British soul singer Amy Winehouse died in her London apartment on Saturday of yet-unexplained causes, according to British police. The singer, whose battle with substance abuse was well documented, perhaps best by her own song, “Rehab,” was 27 years old.
The news, like the sudden death of any young person, came as a shock —and not as a shock.
She had been working on staging a comeback, but recent concert performances had been lackluster, with the singer frequently appearing too intoxicated to complete the songs that she had written that earned her five Grammys in 2008.
Anyone who saw the YouTube footage of a June concert in Belgrade knew she was ill — she canceled her European tour directly after. Before Saturday, that clip was a funny train wreck. Now it looks like a cry for help.
Winehouse had only released two discs of music, her last and most famous, “Back to Black,” in 2006. But although her quantity was minimal, the quality was so outstanding and revealing that it may have been all she could give. She lived her life like the lyrics she wrote: her misery, heartache and self-destructive urges all spoke to a pain that connected to listeners around the world. She told us she was trouble. But we never believed her when she said she was no good. Here we look at the highs and lows of her all-too-short life.
Sept. 14, 1983
Amy Jade Winehouse is born in Southgate, London, to jazz-loving, Jewish parents.
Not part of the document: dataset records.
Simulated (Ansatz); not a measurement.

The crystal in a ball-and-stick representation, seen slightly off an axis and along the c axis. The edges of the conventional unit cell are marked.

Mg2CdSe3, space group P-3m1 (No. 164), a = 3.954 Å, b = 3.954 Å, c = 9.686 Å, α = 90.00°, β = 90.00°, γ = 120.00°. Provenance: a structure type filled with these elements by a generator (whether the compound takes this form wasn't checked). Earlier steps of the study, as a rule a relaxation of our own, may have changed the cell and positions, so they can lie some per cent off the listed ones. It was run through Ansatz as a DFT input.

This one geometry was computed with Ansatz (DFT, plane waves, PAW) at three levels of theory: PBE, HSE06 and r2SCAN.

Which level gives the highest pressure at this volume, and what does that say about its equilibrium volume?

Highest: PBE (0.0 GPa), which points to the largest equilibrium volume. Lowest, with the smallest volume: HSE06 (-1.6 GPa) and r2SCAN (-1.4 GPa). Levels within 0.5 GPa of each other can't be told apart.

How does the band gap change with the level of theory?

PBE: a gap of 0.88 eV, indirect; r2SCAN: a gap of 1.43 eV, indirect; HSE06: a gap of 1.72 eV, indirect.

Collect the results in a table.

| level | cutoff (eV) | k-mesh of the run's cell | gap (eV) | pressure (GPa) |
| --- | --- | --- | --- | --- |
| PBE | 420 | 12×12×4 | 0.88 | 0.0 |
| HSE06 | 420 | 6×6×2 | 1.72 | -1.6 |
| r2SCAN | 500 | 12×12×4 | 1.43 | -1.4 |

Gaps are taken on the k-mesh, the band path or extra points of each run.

She forms the rap group Sweet ’n’ Sour at age 10.
1993 through her teens
Winehouse goes to school, including the Sylvia Young Theatre School, which has an emphasis on performing arts. She claims she was expelled at 14, although Young disagrees and has called her “one of the greatest” despite being “disruptive in class.”
Winehouse’s boyfriend, singer Tyler James, sends in her demo tape. She signs with Simon Fuller, music producer and “American Idol” creator.
Her major label debut, “Frank,” is a critical darling, nominated for the prestigious Mercury Prize, and it becomes a hit in the U.K. — though it never fully crosses over in America.
“Back to Black,” her old-school R&B collaboration with music producer Mark Ronson, features hits “You Know I’m No Good” and “Rehab.” This — along with her beehive hairdo — makes her an international megastar. Metro photographer Nathan Fried-Lipski captures her on the streets of Boston on the day of her show on this landmark tour.
With five awards, she wins the most Grammys ever by a female British act, nabbing awards for Best New Artist, Record of the Year and Song of the Year. She is seen here hugging her mother, Janis Winehouse, after receiving the Record of the Year award.
5. 2008 and on
It’s all a blur. Despite cutting some tracks and scattered live appearances, Winehouse is more frequently seen stumbling out of nightclubs or off a stage. This photo is from her last show ever at Kalemegdan Park on June 18 in Belgrade, Serbia.
6. July 23, 2011
Winehouse is pronounced dead by British police. With an autopsy scheduled for today, the cause of death is currently unknown, although an overdose is suspected. Here, a fan lights vigil candles outside her home in London.